I was bored a couple years ago and wondered if you could add two primes together to get another prime. After some thinking I realized it can be done if and only if one of those primes is two, meaning there are infinite ways to do this if and only if the twin prime conjecture is true.
Assuming you are using an old style balance scale with two pans, one usually for the sample and the other for the standard weights, you could fill in missing weights/numbers by putting a small weight on the side with the sample. This would essentially subtract from the standard weights on the other side. This would work a bit like Roman numerals, I, II, III, IV, V, VI... or 1, 2 , 2+1, 5-1, 5, 5+1...
I see Grimes, I click like.
What about videos like this one, where there’s only one Dr Grime?
Another great video featuring Dr Grime (my favorite!)
This is quite interesting because I always wondered the reasoning behind the imperial system since metric system seemed so easy to my decimal brain.
But practical numbers make the inches, feet, pounds, etc make some sense.

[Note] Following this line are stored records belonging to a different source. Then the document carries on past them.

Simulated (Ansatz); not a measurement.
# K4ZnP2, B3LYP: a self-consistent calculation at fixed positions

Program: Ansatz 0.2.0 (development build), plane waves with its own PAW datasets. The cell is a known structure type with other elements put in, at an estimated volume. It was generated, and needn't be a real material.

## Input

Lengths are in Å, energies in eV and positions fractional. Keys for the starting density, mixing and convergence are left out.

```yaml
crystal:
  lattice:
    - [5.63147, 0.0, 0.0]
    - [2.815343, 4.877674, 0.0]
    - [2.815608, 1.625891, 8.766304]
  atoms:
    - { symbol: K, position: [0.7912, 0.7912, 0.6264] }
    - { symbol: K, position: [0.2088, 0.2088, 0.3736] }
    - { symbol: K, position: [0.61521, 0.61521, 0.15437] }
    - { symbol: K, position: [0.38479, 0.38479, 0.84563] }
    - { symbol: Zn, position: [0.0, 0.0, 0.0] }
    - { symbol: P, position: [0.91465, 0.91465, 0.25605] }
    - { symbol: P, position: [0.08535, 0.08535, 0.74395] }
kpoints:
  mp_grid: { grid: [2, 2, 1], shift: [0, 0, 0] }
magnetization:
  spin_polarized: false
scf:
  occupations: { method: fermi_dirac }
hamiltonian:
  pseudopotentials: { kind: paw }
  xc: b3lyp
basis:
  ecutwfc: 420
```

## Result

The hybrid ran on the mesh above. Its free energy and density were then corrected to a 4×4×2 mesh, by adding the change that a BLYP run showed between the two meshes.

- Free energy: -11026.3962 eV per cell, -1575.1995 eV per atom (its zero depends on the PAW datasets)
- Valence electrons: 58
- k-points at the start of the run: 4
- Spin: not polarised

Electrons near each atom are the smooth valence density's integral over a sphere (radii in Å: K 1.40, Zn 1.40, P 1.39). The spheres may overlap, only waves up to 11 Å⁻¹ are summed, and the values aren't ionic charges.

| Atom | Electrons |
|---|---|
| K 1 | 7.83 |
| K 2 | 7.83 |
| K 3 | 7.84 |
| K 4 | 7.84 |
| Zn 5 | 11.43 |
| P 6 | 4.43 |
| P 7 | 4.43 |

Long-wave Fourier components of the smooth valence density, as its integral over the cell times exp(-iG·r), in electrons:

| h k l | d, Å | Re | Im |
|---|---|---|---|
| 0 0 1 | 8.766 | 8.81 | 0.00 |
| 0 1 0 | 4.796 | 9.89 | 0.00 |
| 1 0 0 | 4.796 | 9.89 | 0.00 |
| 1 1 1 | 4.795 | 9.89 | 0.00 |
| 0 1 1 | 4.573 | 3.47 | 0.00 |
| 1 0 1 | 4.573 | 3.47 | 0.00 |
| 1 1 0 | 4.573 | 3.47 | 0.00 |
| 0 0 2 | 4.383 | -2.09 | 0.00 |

The reasoning is mostly people cobbling stuff together over thousands of years (Imperial measures were largely based on Roman measures).
But, yes, hundreds of years ago, having things that broke into convenient fractions was useful for practical purposes. Which is why you see things like 12, 16, 24 pop up a lot. Similarly, they tended to be based on approximations of common objects or body parts. A foot was about the length of a typical adult male foot.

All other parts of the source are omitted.